Missing money? Belknap County budget at risk over revenue that may not materialize

Money from state for pensions, Gunstock revenue at issue

By MICHAEL KITCH, LACONIA DAILY SUN

LACONIA — While seeking to forestall any increase on the property tax burden without further depleting an already shrunken fund balance, the Belknap County delegation has written a budget that by projecting revenue that will not be collected, has increased the risk of one or the other.
Rep. Marc Abear (R-Meredith), the principal architect of the budget, flatly declined to comment on the revenue projections.
The Belknap County Delegation has estimated revenues in the budget that include $290,810 representing an anticipated contribution from the state toward the employer contributions to the New Hampshire Retirement System to fund the pensions of county employees. These funds are unlikely to be forthcoming.

Moreover, the delegation inflated the anticipated contribution from the state by assuming it applied to all county employees. But, since the county employs no school teachers, it would have applied only to members of the Sheriff's Department and Corrections Department. County Administrator Debra Shackett calculated that that if the state were to contribute 15 percent funded, the county's share would only be discounted by $75,000, not $290,810.

Meanwhile, the delegation also appears to have overestimated the revenue it expects to receive from Gunstock Mountain Resort. When the current Memorandum of Understanding between the county and resort expired, the delegation asked for $100,000 in negotiating its renewal, but included $175,000 in revenue in its 2017 budget, leaving a shortfall of $75,000.

The delegation could acknowledge its error and submit revised revenue estimates to the New Hampshire Department of Revenue Administration before it begins the process of setting the county tax rate in September. Shackett has calculated that correcting for the shortfall in revenue would increase that the budgeted amount to be raised by property taxes from $12,963,440 to $13,329,250, an increase of 2.74 percent.
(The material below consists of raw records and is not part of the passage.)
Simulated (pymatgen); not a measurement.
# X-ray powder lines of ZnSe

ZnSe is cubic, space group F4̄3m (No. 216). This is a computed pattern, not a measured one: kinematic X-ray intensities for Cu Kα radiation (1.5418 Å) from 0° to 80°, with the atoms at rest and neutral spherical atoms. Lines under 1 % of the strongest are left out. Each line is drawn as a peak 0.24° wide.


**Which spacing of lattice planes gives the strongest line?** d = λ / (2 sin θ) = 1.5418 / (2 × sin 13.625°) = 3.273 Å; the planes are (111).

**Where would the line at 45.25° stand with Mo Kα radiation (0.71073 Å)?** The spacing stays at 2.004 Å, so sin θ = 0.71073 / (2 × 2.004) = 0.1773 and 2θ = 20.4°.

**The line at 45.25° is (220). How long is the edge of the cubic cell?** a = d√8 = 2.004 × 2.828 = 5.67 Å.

Alternatively, by state statute, RSA 21-J:35, IV, provides that if, in the course of computing and setting the county tax rate, the Commissioner of Revenue Administration "finds that the estimated revenues included are inaccurate or inappropriate he shall adjust the estimates in question" and notify county officials of the changes.

Without changes to the revenue estimates, the county could end the year with a revenue shortfall that would reduce the money on hand. The fund balance stood near $3.4 million at the end of 2016. The delegation's budget applies half of that against property taxes in 2017. With a further reduction reflecting the revenue shortfall, the fund balance could dip to near $1.3 million. Shackett projects the tight operating budget will leave scant surplus to replenish the fund balance at year end. She has projected that with minimal operating surpluses, continuing to apply $1 million or more to county property taxes, the fund balance could shrink to less than $1 million in 2018 and 2019.

Moody's Investor Services has pointed to annual appropriations from the fund balance to balance the operating budget among the major fiscal challenges facing the county, and weighing on its credit rating. At the same time, without a stable and robust fund balance in the neighborhood of $4 or $5 million, the county will lack the resources to stabilize county tax rates.